HW5: Kernels for Regression, SVMs, and PCA


Last modified: 2020-12-01 09:40

Status: RELEASED.

Due date: Wed. Dec. 2 at 11:59PM AoE (Anywhere on Earth) (Thu 12/3 at 07:59am in Boston)

Updates

Overview

In this HW, you'll complete the following:

Part I: Concept Questions (25% of your grade)

  • Problem 0 has conceptual questions about SVMs
  • Problem 1 has conceptual questions about PCA

Part II: Case Study on Kernel Methods for Temperature Forecasting

  • Problem 2 has coding tasks (25% of your grade)
    • You'll edit starter code in .py files.
  • Problems 3-6 are analysis and implementation tasks (50% of your grade)

    • You'll implement tasks in a Jupyter notebook and produce plots and tables for a report

Turn-in links:

Files to Turn In:

PDF report:

  • Prepare a short PDF report (no more than 5 pages).
  • This document will be manually graded.
  • Can use your favorite report writing tool (Word or G Docs or LaTeX or ....)
  • Should be human-readable. Do not include code. Do NOT just export a jupyter notebook to PDF.
  • Should have each subproblem marked via the in-browser Gradescope annotation tool)

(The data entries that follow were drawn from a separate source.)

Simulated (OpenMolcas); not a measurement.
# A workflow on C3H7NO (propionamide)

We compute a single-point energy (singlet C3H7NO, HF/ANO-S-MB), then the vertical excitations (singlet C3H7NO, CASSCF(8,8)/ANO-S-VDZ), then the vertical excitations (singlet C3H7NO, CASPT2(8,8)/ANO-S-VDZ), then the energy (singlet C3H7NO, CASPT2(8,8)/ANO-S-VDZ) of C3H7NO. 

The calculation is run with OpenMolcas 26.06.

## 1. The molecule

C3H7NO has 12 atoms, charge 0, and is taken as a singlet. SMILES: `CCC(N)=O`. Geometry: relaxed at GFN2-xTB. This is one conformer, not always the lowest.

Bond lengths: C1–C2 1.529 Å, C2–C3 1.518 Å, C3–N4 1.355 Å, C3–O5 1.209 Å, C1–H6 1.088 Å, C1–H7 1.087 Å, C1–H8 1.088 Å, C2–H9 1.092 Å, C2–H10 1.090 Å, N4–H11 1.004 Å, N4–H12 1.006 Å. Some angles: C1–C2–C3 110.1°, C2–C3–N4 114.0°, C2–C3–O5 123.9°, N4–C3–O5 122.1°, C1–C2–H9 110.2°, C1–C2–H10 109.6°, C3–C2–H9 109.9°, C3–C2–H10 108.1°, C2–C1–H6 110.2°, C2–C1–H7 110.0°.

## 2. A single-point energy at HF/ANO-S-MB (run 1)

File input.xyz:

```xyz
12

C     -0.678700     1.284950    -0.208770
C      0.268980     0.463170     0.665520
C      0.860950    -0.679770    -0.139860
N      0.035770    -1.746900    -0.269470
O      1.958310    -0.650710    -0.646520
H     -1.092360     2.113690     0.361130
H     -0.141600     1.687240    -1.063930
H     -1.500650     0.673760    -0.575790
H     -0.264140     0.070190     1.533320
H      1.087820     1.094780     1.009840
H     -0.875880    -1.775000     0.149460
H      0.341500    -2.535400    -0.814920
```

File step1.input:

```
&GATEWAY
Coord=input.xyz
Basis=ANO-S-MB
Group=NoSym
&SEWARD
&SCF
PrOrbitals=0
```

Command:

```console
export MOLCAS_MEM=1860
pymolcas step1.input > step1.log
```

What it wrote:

ZIP file of source code should contain:

  • linear_kernel.py (will be autograded)
  • sqexp_kernel.py (will be autograded)
  • periodic_kernel.py (will be autograded)
  • hw5.ipynb (just for completeness, will not be autograded but will be manually assessed if necessary.)

Evaluation Rubric:

See the PDF submission portal on Gradescope for the point values of each problem. Generally, tasks with more coding/effort will earn more potential points.

Jump to: Background   Problem 0   Problem 1   Dataset   Starter Code   Problem 2   Problem 3   Problem 4   Problem 5   Problem 6

Background

To complete this HW, you'll need some knowledge from the following sessions of class:

  • SVMs (day18)
  • Kernel Methods (day19 and day20)
  • PCA (day22)

Below, we have specified relevant kernel functions for feature vectors \(x \in \mathbb{R}^F\) of size \(F\).

Linear kernel or (dot product kernel)

This is the simplest kernel: just the dot product (aka inner product) of the two original feature vectors:

$$ k(x, z) = \sum_{f=1}^F x_f z_f = x^T z $$

This kernel has no hyperparameters.

Squared-exponential kernel

This kernel signals its "similarity" by the squared distance between two feature vectors of size \(F\).

$$ k(x, z) = \text{exp} \left( - \frac{(x-z)^T(x-z)}{\ell^2} \right) = \text{exp} \left( - \frac{\sum_{f=1}^F (x_f - z_f)^2}{\ell^2} \right) $$

This kernel has one hyperparameter: the length-scale \(\ell > 0\).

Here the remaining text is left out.